Mexican Influences on Mexican Cuisine

Other culinary traditions have influenced Mexican cuisine; African, Caribbean, Chinese, Portuguese and Philipino dishes can all be found in Mexico, but the greatest influence on Mexican cuisine is the different regional variations in the flavors, ingredients, cultural practices, and special dishes across the country. (See Brooke O’Connor’s article, “Seven Regions of Mexican Flavors,” in the August 2023 issue of The Eye.)

Northern Mexico offers grilled meats – we’ve passed many a barbacoa establishment coming south through Monterrey and Querétaro; the closer you are to the border and “Tex-Mex” land, the more frequently you’ll eat flour tortillas. And here in Oaxaca, have you had chapulines drowning in cheese? Salt and crunch can’t beat it!
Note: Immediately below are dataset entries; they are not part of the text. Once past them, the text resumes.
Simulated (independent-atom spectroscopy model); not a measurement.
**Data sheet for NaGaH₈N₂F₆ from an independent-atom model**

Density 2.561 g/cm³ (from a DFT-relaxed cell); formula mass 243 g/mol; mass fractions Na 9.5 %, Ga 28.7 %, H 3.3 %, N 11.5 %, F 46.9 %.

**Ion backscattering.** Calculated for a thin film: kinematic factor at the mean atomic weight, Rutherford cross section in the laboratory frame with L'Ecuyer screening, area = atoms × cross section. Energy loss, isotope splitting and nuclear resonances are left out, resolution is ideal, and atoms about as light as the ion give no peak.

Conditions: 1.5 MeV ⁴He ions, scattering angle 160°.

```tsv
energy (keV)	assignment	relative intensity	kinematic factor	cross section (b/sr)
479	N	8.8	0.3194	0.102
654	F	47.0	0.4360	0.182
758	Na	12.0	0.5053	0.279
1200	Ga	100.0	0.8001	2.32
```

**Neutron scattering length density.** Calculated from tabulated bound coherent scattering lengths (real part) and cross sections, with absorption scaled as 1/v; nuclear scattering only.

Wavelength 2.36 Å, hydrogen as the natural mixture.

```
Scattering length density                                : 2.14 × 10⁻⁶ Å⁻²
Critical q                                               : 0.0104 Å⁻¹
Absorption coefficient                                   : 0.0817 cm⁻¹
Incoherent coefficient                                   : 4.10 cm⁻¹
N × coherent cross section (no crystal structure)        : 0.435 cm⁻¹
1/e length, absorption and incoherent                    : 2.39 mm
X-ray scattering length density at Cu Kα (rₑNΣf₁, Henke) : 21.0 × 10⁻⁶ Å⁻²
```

Contrasting Transitions:Guerrero and Aguilar Among the Maya

By Randy Jackson

The path of human history is a story of successive transitions. Few transitions are peaceful enough to allow the individuals affected to adjust without a personal cost. The greatest historical transitions are the collapse of civilizations. Pre-Conquest, and over the course of 3,000 years, Mexico has had seven major civilizations: The Olmec, the unknown culture or cultures that built Teotihuacán, Zapotec, Mixtec, the Maya, the Toltec, and the Aztec. The last of these civilizations, the Aztec, ended with the Spanish Conquest.

When wandering the ruins of some of these ancient civilizations, I believe one question intrigues us all: What was it like to be a person living in those ancient times? Anthropologists and archaeologists can articulate many aspects of the daily lives of people in these civilizations surprisingly well. These aspects are things people did, how they lived, even what they might have believed. But, except for the leaders of these civilizations, very little is known about any individual, especially individuals who had witnessed the transition of one civilization to another.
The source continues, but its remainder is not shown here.